In the short term, the NBR sees a sequential GDP acceleration in 1Q18, followed by a slowdown in 2Q18. In the medium term, the central bank expects a slowdown with GDP growth ‘remaining above potential in 2018 and falling only slightly below potential next year’. Core inflation is seen near the upper bound of the target interval at the end of the policy horizon in 1Q20 which, under the policy assumption for ‘monetary conditions would become markedly less accommodative during this year and turn marginally restrictive towards end-2019’ which implies more rate hikes in the pipeline, but likely with a lower frequency, in our view.
The minutes mentioned that ‘monetary conditions had continued to become less accommodative in April’ due to NBR sterilisation operations with full allotment and suggest that this policy will continue to consolidate ‘the effects caused by the NBR’s tighter control over money market liquidity’ in order to reverse the widening trends of the interest rate gap between loans and deposits.
‘Some Board members underlined that the likely steeper and relatively persistent climb of the annual inflation rate significantly above the upper bound’ risks ‘de-anchoring inflation expectations over the medium’ leading to higher costs for bringing back inflation under control, highlighting the role of central bank credibility.

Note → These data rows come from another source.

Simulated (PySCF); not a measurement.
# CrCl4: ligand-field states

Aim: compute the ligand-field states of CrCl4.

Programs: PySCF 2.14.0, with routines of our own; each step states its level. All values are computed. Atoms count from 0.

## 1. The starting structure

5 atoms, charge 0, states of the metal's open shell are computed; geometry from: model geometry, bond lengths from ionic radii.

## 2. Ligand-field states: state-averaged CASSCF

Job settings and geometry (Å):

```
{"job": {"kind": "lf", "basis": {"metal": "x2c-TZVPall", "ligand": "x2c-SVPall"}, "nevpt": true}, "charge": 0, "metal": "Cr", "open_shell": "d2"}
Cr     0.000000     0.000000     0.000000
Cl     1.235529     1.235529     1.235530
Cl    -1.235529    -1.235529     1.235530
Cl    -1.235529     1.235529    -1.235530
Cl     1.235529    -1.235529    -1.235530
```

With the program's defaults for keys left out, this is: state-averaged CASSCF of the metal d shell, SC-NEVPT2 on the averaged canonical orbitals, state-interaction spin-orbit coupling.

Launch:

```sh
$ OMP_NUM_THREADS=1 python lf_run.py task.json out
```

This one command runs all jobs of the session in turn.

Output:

To sum-up, it seems that the next meeting on 4 July would be a rather non-event, with the central bank likely to cite the ongoing adjustment after recent policy actions. The full allotment open market operations are likely to continue despite RON firming pressure in order to encourage domestic savings. There are another four NBR Board meetings for the rest of this year and we have pencil in another hike, most likely in 4Q, but depending on the updated inflation forecast we could see it frontloaded at 6 August meeting.